LOS ANGELES — The Dodgers finally held a lead on Monday night. That alone felt like progress for a team mired in one of its toughest stretches of the season. It was their first advantage since Friday, when they managed to scratch together three runs against Chris Sale in what seemed like one of their finest wins of the year. But since then, the momentum has vanished, and the Dodgers have dropped three straight games.
After losing 7-2 on consecutive days to close out the series against the Atlanta Braves, the Dodgers fell 9-3 to the San Francisco Giants on Monday night. The game was tied 3-3 after six innings, but the bullpen unraveled. Alex Vesia surrendered three hits and a walk while recording just one out in a three-run seventh inning. Then Wyatt Mills walked four batters and hit another in a three-run ninth, turning a close contest into a lopsided defeat.
A 6-3 deficit would have been tough enough, especially against the worst offense in Major League Baseball. But the Dodgers' bats have gone quiet. They've been held to three runs or fewer in nine of their last 12 games, a troubling trend for a lineup packed with All-Stars.
"The effort, the focus is there, I thought the fight was there. You know, we're going to come out of it," manager Dave Roberts said Monday night. "It's frustrating while you're in it, but we just have too much talent and too much desire to keep doing this for much longer."

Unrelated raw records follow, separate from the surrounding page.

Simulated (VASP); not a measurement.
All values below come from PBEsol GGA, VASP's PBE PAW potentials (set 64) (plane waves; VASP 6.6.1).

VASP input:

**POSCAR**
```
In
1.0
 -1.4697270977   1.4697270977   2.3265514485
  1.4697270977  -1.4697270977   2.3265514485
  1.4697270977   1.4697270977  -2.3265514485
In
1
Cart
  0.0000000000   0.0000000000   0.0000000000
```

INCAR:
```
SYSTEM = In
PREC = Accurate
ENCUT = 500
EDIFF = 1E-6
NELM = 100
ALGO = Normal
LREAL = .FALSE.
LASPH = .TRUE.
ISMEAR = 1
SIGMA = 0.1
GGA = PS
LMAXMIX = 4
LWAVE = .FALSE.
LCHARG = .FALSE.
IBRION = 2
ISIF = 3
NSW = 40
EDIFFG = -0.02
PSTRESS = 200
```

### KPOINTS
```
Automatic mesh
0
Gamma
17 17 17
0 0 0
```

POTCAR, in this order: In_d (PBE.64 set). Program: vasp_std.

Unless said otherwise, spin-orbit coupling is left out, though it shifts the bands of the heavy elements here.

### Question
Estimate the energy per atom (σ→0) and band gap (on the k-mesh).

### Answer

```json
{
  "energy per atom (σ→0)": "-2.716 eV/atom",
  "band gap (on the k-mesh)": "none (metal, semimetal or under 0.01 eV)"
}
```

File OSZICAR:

History is not on their side. Three straight blowout losses—by five runs or more—ties a Los Angeles Dodgers franchise record, last set on June 12-14, 2008. That's a mark no team wants to match.
The Dodgers are turning to their two best starting pitchers in the next two games, hoping to lower the threshold for victory. Yoshinobu Yamamoto takes the mound on Tuesday, followed by Shohei Ohtani on Wednesday. But Ohtani the hitter is struggling through one of his worst stretches in years. His .404 slugging percentage over the first 38 games is his lowest in any such span since 2021 with the Angels. Roberts confirmed Monday that Ohtani will not hit in one of the final two games of the series.
Ohtani isn't alone in his offensive struggles. Teoscar Hernández has been fighting through a rough patch, and he didn't record an extra-base hit in the series opener. For a team built on star power and high expectations, the Dodgers are searching for answers—and hoping their talent and determination will soon turn things around.